The CBC came a day late and a dholki short to the inaugural Jagmeet Singh braunnose derby.

“Canada’s newest federal party leader scrums in Ottawa,” tweeted Susan Bonner, with a pic of rag-top Liberal cabmin Navdeep Bains (first elected to the House of Commons in, er, 2004).

The cerebral World At Six hostess, upon realizing she’d gotten her turbans twisted, deleted the tweet, the howler barely noticed as the rest of the fourth estate stampeded to sniff the kachera of the Dippers’ new hot-crossed manbun.

The Globe and Minion‘s Margaret Wente, par exemple, hot-flashed: “He has the posture of a warrior — brash, worldly, fearless and also supermanly. Not a beta male, as Justin sometimes tends to be. He’s an alpha, with a full luxuriant beard and a serious kirpan [!] to match.”

The next election, Peggy reckons, is pretty much decided: Sure, Justin boxes, but juicy Jagmeet does jiu-jitsu! (Readers may similarly recall Jean Crouton‘s famed waterskiing photo-op was decisively trumped by the totally awesome jet-ski prowess of Prime Minister Stockboy Day).

The media mythmaking has been thick, juxtaposing privileged Justin with scrappy Jagmeet, who clawed his way up from nothing in the face of racist bullying (he’s actually the son of two doctors, who, when the meanies in class got too mean, packed him off to a tony private school in the Detroit suburbs).

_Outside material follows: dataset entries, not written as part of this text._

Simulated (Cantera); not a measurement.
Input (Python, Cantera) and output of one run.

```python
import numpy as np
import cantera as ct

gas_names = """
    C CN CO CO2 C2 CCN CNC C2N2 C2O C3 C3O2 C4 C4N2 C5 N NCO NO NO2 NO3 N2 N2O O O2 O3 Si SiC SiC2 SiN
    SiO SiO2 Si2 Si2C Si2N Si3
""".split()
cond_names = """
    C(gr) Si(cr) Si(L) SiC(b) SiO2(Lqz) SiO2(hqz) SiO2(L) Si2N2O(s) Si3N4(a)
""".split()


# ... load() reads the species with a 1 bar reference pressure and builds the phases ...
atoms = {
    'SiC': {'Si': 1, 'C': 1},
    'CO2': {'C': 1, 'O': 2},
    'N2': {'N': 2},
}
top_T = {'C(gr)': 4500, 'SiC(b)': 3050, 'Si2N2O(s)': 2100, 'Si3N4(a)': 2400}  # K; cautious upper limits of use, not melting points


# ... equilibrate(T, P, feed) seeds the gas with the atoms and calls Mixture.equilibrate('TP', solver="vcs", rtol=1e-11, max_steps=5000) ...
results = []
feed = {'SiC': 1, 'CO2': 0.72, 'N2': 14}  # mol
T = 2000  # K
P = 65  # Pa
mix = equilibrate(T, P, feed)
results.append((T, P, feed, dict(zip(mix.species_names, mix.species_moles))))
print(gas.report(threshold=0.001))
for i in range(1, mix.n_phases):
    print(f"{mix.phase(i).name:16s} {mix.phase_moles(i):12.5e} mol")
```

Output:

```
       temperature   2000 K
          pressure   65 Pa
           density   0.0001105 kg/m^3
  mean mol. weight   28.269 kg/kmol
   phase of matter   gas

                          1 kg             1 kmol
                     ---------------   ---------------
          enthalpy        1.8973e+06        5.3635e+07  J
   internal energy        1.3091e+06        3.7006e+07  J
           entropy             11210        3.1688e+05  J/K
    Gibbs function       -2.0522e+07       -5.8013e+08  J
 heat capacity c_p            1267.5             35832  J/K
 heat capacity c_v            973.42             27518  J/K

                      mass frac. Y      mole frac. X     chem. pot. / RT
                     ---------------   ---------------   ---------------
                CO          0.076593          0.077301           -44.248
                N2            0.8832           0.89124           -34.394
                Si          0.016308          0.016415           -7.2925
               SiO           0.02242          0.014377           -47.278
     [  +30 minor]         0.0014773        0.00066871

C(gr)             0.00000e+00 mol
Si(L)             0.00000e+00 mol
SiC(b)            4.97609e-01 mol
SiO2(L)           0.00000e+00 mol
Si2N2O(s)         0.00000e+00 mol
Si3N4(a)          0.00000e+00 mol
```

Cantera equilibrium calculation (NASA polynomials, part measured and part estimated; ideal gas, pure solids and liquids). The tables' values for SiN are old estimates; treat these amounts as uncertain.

Back at the Corpse, though, Power and Politics stunt ‘stache Terry Milewski was having no truck or trade with Jagmania, tartly tweeting that the hirsute onanist had requested an advance look at the interview questions ahead of his appearance on the show.

Request denied, and team Jagmeet’s fears of a sandbagging proved only too justified, as Milewski mounted a favourite hobby-horse, the ongoing veneration of Sikh “martyrs” like Talwinder Parmar, founder of Babbar Khalsa, designated a terrorist group in Canada, and mastermind of the 1985 Air India bombing.

Saint Talwinder

Parmar slipped out of Canada in 1988 and was whacked by police in India in 1992. Posters bearing his likeness, ubiquitous at Canadian Vaisakhi Day parades, are squinted past by glad-handing politicians eager to tap them Sikh votes.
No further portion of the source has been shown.